Istanbul is expensive even after death
Istanbul's Karacaahmet cemetery. (AA Photo)


It seems like people living in Istanbul will not be able to escape the city’s expensive lifestyle even after death as the Istanbul Metropolitan Municipality announced a 10% hike on graveyard prices starting in 2020.

According to a statement by the municipality, the "first-grade" graveyards located in upscale neighborhoods such as Çengelköy, Karacaahmet, Rumelihisarı and Zincirlikuyu will see their lot prices increased from TL 30,000 ($5,180) to TL 34,000 ($5,870). The affordable "third-grade" lots located in the city’s outer districts where the dead can be peacefully forgotten by relatives also had their prices increased from TL 4,000 ($680) to TL 4,500 ($780).

The municipality also spiked the prices of graveyards for minorities from TL 6,500 ($1,100) to TL 7,150 ($1,230) and bumped funeral service fees from TL 300 ($50) to 350 ($60).
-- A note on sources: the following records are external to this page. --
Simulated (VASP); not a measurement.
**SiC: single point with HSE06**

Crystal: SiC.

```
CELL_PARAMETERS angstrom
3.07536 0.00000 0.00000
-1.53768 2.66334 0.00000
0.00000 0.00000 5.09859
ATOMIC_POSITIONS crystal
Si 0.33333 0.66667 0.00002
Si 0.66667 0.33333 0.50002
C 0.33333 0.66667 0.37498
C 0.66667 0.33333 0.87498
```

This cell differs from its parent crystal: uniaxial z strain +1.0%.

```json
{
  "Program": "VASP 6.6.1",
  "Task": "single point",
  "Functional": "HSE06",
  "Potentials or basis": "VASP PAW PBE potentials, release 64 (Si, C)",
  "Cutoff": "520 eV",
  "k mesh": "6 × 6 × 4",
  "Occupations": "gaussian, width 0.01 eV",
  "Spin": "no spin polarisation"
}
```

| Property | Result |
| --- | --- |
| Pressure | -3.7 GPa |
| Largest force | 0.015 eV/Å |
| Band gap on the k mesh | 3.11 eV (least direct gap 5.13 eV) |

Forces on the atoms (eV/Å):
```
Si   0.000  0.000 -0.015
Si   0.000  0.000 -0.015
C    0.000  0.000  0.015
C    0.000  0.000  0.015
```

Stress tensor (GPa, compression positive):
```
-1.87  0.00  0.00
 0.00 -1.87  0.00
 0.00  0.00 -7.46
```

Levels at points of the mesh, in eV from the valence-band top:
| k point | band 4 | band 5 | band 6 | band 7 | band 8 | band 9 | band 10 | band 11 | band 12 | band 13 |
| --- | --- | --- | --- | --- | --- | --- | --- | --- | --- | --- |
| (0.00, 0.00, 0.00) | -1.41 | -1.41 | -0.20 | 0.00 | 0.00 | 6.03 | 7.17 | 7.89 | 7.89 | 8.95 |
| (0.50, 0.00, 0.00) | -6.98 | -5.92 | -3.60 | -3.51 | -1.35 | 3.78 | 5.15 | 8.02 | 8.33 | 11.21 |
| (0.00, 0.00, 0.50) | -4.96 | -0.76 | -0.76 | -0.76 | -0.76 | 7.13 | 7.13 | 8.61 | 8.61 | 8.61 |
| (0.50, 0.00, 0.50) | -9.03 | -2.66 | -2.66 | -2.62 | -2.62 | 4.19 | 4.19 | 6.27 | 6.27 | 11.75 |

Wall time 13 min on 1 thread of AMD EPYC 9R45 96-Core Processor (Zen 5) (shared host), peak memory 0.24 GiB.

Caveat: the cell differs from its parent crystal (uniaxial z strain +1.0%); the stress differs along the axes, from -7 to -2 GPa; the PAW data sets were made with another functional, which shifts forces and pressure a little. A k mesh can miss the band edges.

Cemeteries are divided into four categories and their location determines how they are classified. The municipality occasionally re-regulates the prices for burial plots and prices change based on a cemetery's location, physical features and current economic indicators.

Zincirlikuyu, Istanbul’s most expensive graveyard site lies next to the city's busiest financial hub, under the shadow of skyscrapers. It is also the common final resting place of the country’s rich and elite, from Turkey’s richest businessmen to its most famous singers. Since some graveyards have reached a point where they have no new burial plots, prices for existing ones can skyrocket, sometimes reaching millions of Turkish liras.

Istanbul, the most diverse in the country in terms of population, has 502 Muslim and 67 minority (Armenian, Greek, etc.) cemeteries.